Of course there was a spate of theories, some more plausible than others. Had the ship been boarded by pirates or subject to a mutiny by the crew? There were no signs of violence and nothing had been plundered. Could the crew have all eaten contaminated food (bad flour being the principal culprit), hallucinated and jumped overboard? Again no evidence was found. Had they feared the ship's cargo (1,700 barrels of poisonous 'denatured' alcohol) was about to explode and so abandoned ship? Once more there was no hard evidence to suggest this was the case. Had they been washed overboard by a sudden waterspout? Or abducted by an alien space-ship (a novel idea in the 1880s)? Or plucked from the safety of their craft by a mighty malevolent sea creature? This latter giant squid theory, though of course completely implausible, is my favourite bonkers solution to the enduring mystery of the disappearing crew.

Giant Squid Theory
Here are the hard facts. The Mary Celeste was found by another merchant ship plying the same route from New York to Europe some nine days after the last entry was made in the ship's log. The log itself gave no hint of any problems with the vessel, its cargo or its crew, The ship's company actually consisted of Captain Briggs, his wife and baby daughter and seven "peaceable and first class" sailors. For a reason still to be determined - and perhaps it never will be - the whole contingent appears to have abandoned ship in orderly fashion one morning just off the island of Santa Maria, for the boat's dinghy (which doubled as life-boat) was missing from the deck along with the captain's navigation equipment. In all other respects, the Mary Celeste appeared to be in good trim and was well-provisioned. It was subsequently sailed to Gibraltar where it was the subject of a rigorous examination and a formal salvage hearing. This latter proved inconclusive and the Mary Celeste was released back to its owner to belatedly complete its journey under fresh crew to Genoa in Italy.

Many hundreds of articles, several books and documentary and motion picture films have explored the intriguing phenomenon of this most famous of empty vessels. The riddle of the Mary Celeste endures as the stuff of legend.

Salvaged and Bound For Legend
You knew I wasn't going to leave it there, didn't you? Here, fresh from the imaginarium, is the apocryphal truth about the deserting of the Mary Celeste...
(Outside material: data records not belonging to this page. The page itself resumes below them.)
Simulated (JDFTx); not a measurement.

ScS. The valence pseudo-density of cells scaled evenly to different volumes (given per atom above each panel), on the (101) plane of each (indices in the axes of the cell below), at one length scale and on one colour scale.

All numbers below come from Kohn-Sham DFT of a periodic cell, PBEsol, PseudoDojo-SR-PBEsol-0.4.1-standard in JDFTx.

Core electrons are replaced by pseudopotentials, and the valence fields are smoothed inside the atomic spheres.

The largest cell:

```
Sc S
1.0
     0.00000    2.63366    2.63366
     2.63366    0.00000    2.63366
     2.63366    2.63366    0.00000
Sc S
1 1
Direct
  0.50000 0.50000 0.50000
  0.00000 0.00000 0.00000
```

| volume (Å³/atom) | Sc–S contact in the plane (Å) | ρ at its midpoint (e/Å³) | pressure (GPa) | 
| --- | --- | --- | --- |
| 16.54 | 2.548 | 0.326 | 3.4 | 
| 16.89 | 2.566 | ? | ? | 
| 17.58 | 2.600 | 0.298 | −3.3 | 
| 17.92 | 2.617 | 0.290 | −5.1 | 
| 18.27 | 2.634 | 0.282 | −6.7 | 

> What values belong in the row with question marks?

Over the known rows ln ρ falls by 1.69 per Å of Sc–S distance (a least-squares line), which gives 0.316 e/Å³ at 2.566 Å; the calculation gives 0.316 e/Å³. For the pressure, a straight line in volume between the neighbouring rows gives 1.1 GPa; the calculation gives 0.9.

The secret to the riddle lies in treasure and a map that had long been in the possession of the family of Captain Briggs' wife. At one time, the islands of the Azores had been on the bullion run from South America to Europe and Portuguese pirates had regularly operated in the region in the 16th and 17th centuries. Just off the east coast of Santa Maria (the eastern-most island in the chain) lies the tiny islet of Sao Lourenco - check any good seadog map for proof. On this islet there was buried a chest of treasure that the crew of the Mary Celeste aimed to claim as their own. The Captain, his wife and child were planning to start a new life in Europe with their share of the spoils; the rest of the crew had been hand-picked and were to be cut in on the reward. All of this was being accomplished under the innocent cover of a merchant voyage. On the eve of 25th November 1872, a fortnight after sailing from New York,  the vessel anchored offshore from Santa Maria and early the next morning everybody on board (wife and baby included) set out to row the half-mile to the islet of Sao Lourenco armed with treasure map, compass, telescope, spades and provisions for the day. The map was an accurate enough depiction and the hoard of bullion was easy to locate and dig up. Everyone was in high spirits as they loaded the chest into the dinghy and pulled off back towards the Mary Celeste - but no one had reckoned with the fearful Diabdomar (the devil of the sea). Just as the happy crew was nearing the mothership, up from the depths surged the giant avenging squid. In a thrashing minute it had seized the little dinghy, ensnaring all of the occupants in its various tentacles and dragged the whole lot of them down to their unpleasant deaths. The dinghy was matchwood, the treasure was safely settled in the sand fifteen fathoms deep and once the Diabdomar had loosened the Mary Celeste's anchor and set it drifting in deeper water towards Portugal, his duty was done. (The end.)

And that's not all. I leave you with this latest fabrication, a spectacularly tentacular new poem...

Bidding Of The Squid
Written in ancestral ink,
the covenant with bold Bartolomeu
ordains that there must ever be
a mindful devil of the sea,
Diabdomar, to guard
the hard-won treasure stowed
upon this rocky crop of Sao Lourenco
by the buccaneer who set our forebear
free of that mesh of sailors' nets
in which he had been snared.

It is a debt of gratitude,
a duty owed in perpetuity.
Thus constantly
at fifteen fathoms deep
with cold, mistrustful eye,
this watch Diabdomar have kept
nigh on three long centuries.

Perchance our liberator
may return to claim his silver hoard.
If that happens, we devils of the sea
shall surely know and be released;
but in the while
with fearsome beaks, tenacious
tentacles and hearts of ice
we lie low beneath concealing waves,
ready in a trice to foil the perfidy
of any brazen blackguard fool abroad
who dares to try and steal Bartolomeu's reals.